Deep dive into OSE 2.1 Kubernetes Backup & Restore
By: Date: 01/11/2021 Categories: VMware Tags:

We are delighted to announce that OSE 2.1 is now available and offers many new features and enhancements to start immediately benefitting from.

The plethora of the OSE 2.1 new capabilities span from global bucket sync policy applied to a single or multi-site tenants, through the app and subordinate user role customization to Kubernetes backup and restore.

Undoubtedly, the highlight of this release is the Kubernetes backup and restore.  This new feature complements the previously available OSE capabilities for storing unstructured data and backing up Cloud Director tenants’ vApps and Catalogs in S3 storage.

What is Kubernetes Backup and Restore?

The most notable feature in OSE 2.1 is undoubtedly the Kubernetes backup and restore. It comes in handy when you need to recover the data of a Kubernetes cluster that has experienced data loss, an infrastructure problem, or has a defective service that needs to be recovered. Another use case would be if you have a Kubernetes namespace that has been accidentally deleted and you want to restore it, or the whole cluster needs to be replicated for debugging or staging.

The Kubernetes clusters that can be backed up and restored include the CSE-managed Kubernetes clusters (TKG and CSE-managed native clusters) and external vanilla Kubernetes clusters. The CSE-managed clusters are automatically discovered, while the external Kubernetes clusters require their kubeconfig.yaml files are uploaded into the OSE 2.1 UI. In the second case, OSE connects to the selected cluster through that yaml file and deploys the backup and restore agent if the cluster is selected for protection.

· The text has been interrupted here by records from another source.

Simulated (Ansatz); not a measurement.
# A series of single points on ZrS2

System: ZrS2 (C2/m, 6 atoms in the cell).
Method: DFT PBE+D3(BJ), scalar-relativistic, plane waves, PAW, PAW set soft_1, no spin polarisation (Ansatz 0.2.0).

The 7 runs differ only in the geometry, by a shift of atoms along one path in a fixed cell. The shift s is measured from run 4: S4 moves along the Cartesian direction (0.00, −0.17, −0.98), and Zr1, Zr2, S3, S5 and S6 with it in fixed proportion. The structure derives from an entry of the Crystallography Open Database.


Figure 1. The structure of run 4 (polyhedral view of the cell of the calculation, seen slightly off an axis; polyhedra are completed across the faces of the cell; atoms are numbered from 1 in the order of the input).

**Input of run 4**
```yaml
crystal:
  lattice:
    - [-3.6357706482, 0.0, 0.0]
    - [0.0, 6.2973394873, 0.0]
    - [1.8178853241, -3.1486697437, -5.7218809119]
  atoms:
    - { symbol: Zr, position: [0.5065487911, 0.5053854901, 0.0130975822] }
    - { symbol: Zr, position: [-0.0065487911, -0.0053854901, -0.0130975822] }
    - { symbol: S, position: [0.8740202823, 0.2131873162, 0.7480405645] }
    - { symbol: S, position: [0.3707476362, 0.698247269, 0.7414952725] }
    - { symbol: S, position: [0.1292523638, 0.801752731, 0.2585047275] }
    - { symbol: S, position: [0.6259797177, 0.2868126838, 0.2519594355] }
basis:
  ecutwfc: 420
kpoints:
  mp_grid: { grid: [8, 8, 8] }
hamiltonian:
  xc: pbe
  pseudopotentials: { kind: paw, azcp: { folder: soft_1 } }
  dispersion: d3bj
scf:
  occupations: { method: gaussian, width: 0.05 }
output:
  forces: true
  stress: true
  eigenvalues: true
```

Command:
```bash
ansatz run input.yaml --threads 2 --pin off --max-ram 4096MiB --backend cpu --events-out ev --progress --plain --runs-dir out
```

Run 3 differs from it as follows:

How does the Kubernetes backup work?

The central piece of Kubernetes backup and restore is that it utilizes the Velero agent, an open-source tool acquired by VMware in 2018. This backup and restore agent is installed transparently in the Kubernetes cluster that has been selected for protection in the OSE 2.1 UI.  The Velero backup and restore agent works in the following way:

  1. An app deployer part of the OSE package installs the Velero helm chart in the selected Kubernetes cluster that will be protected (CSE-managed or external K8S cluster).
  2. Velero backups the selected Kubernetes data on-demand or during a specified time, e.g. every two weeks.
  3. Velero picks the selected Kubernetes data and stores it in a specified S3 bucket.

The following diagram illustrates the workflow.

After the backup and restore agent is installed in the cluster, you can trigger an on-demand or scheduled backup. When you select a scheduled backup, there are a few options you need to specify:

  • The S3 bucket where the backup will be stored.
  • Whether the backup will be encrypted at rest or not – The encrypt at rest helps you protect your backed up data from unauthorized access as the backup data is encrypted in the selected S3 bucket.
  • The backup frequency – This is to specify when the backup will be performed, e.g., every 14 days at 14:32:58. The backup timeline appears in the information of the protected Kubernetes cluster and is a convenient way to track your past backups.
  • The captured backup data can also be kept in the specified S3 bucket for a specific number of days and then automatically deleted. This helps you optimize storage usage, especially when using a public cloud.
  • Finally, what you need to define here is the scope of the scheduled policy. Unlike the on-demand backup, where you back up the entire Kubernetes cluster, the scheduled backup allows you to select what to back up. The options you have are – the entire Kubernetes cluster or only selected namespaces and labels.

Here is an example of a Kubernetes backup schedule:

What is the Kubernetes data that is backed up?

The data that is backed up includes:

  • Kubernetes states in etcd. To restore the cluster, etcd and all relevant assets must be backed up
  • Application data, i.e., persistent volumes

How does the Kubernetes restore work?

The Kubernetes restore process picks a selected backup and restores it on the Kubernetes cluster, which data has been backed up. The restored data replaces the lost data on the Kubernetes cluster. The restore process is fast and easy and all you need to do is pick the backup instance you wish to restore and trigger the restore process from the OSE 2.1 UI. The Velero agent then restores the backup transparently on the source Kubernetes cluster.